Has anyone had success with cooperative groups for grid synchronisation in their kernel when implementing new functions?
I’m getting unresolved overload errors when trying to use cudaLaunchCooperativeKernel(), whereas it was previously working fine when launching normally kernel<<<>>>(*args). However, I need grid syncrhonisation during reduction so need to launch a cooperative kernel.

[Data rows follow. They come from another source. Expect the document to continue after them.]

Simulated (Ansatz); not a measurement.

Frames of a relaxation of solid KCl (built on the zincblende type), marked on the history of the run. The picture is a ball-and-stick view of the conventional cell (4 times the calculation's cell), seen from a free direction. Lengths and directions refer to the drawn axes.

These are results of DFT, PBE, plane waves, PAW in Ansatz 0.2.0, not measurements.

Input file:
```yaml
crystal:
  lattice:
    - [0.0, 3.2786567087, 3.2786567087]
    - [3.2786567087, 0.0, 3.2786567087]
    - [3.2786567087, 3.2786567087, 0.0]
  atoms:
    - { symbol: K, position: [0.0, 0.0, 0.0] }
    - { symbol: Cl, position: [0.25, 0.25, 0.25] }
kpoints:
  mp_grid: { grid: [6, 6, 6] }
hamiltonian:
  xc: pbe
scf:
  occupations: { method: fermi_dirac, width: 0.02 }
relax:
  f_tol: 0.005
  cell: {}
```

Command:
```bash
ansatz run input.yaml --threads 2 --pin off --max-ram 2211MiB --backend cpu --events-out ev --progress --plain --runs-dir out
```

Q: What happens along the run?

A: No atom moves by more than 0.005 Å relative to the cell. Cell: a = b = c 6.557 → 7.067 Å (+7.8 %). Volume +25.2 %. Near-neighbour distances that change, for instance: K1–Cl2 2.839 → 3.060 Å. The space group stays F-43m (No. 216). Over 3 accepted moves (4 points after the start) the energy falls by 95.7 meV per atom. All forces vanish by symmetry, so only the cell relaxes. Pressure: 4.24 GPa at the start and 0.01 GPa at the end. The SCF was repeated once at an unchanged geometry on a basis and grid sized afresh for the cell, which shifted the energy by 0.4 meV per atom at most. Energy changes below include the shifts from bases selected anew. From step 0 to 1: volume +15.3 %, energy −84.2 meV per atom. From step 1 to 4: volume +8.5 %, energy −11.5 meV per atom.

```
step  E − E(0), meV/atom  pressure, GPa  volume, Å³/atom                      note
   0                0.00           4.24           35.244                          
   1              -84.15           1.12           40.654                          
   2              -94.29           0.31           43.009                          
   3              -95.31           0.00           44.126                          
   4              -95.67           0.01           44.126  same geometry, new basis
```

template <typename scalar_t, std::size_t dims>
using TensorAccR = torch::PackedTensorAccessor32<scalar_t,dims,torch::RestrictPtrTraits>;
template <typename scalar_t>
__global__ void a_kernel(const TensorAccR<scalar_t, 4> in_features,
TensorAccR<scalar_t, 2> out_features)
{
cooperative_groups::grid_group g = cooperative_groups::this_grid();
/*do things*/
g.sync();
}
void my_launcher(torch::Tensor features_in, torch::Tensor features_out)
{
AT_DISPATCH_FLOATING_TYPES_AND_HALF(features.scalar_type(),
"instance_pool_forward_kernel",
[&] {
TensorAccR<scalar_t, 4> features_in_acc = features_in.packed_accessor32<scalar_t,4,torch::RestrictPtrTraits>();
TensorAccR<scalar_t, 2> features_out_acc = features_out.packed_accessor32<scalar_t,2,torch::RestrictPtrTraits>();
void *kernelArgs[] = { (void*)&features_in_acc, (void*)&features_out_acc};
cudaLaunchCooperativeKernel(a_kernel<scalar_t>, gridDims,
blockDims, kernelArgs, s_mem, at::cuda::getCurrentCUDAStream());
});
}